Interstellar is the Nolan version of a doom and gloom story.
The movie tackles a topical subject that looms over mankind in real life – the death knell of earth’s ecology. Here, in 2067, that finally happens – crops are dying and a second dustbowl threatens mankind’s survival. Worse, fake news has become mainstream and younger generations are taught fake history.
Professor John Brand (Micheal Caine) has developed two plans, which include finding and colonizing a habitable planet. Former NASA pilot Joseph Cooper (Matthew McConaughey) takes the mission, while the other plan is still being solved.
The off-kilter cinematography, effective sound design and beautiful set pieces provide great visuals. It is reminiscent of 2001: Space Odyssey but creates a pervading sense of underlying dread. It’s attention to the mechanics of space travel and dwarfed shots of the spaceship solidifies this experience, while making you invested in the journey.
Everything else, however, is clunky and ill-conceived.
Interstellar stretches its own logic of science to accommodate its mawkish sentiments about human emotions. It uses a father-daughter story to solve the puzzle at the center of its story with heavy-handed results.
This can be summarized in one scene where scientist and astronaut Amelia Brand (Anne Hathaway) explains how love transcends space and time so she must use her emotions to make a logical decision.
The supporting cast is given thankless roles that are merely there for exposition and to reiterate space jargon. The actors at least, turn in moving performances to compensate for this.
Things go further south when Nolan does a Shyamalan plot twist.
Interstellar demonstrated some scientifically plausible ideas thanks to Kip Thorne in the 2nd act. But it also expects viewers to believe that love conquers all – including spacetime – in what is obviously a nonsensical 3rd act.

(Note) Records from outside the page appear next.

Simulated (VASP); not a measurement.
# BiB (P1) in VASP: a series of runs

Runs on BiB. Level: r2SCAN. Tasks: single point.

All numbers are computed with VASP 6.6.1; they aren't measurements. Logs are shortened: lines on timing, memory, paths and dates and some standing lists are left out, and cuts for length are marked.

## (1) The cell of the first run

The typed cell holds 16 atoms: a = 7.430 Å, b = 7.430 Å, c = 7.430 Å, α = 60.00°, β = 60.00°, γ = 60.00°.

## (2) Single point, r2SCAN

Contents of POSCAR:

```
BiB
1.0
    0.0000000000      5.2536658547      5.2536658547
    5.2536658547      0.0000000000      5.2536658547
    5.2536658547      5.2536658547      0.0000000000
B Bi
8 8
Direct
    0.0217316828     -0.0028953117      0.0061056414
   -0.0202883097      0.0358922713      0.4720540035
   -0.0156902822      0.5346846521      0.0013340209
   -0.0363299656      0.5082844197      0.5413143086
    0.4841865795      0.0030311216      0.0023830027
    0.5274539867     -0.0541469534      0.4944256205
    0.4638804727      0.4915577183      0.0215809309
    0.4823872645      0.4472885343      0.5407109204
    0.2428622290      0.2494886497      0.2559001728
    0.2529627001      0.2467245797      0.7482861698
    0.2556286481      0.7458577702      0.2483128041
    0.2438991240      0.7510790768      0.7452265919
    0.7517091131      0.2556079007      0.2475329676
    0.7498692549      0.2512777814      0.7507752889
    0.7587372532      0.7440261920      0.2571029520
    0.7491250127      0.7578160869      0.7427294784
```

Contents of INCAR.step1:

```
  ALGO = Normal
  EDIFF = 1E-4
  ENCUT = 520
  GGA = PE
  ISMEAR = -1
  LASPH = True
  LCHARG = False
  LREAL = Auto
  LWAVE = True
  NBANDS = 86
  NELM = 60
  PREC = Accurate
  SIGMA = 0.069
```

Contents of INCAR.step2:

Nolan tries to show the endurance of man in a long-drawn-out journey with New Age mumbo jumbo.
In fairness, this doesn’t take away from the entertainment value of the film as long as you ignore the science. Interstellar is a well-acted story of determination and a stunning fictional foray into space exploration.
Interstellar is not as smart as it thinks, but it's stunning imagery, effective sound design, and moving performances make it a great cinematic experience.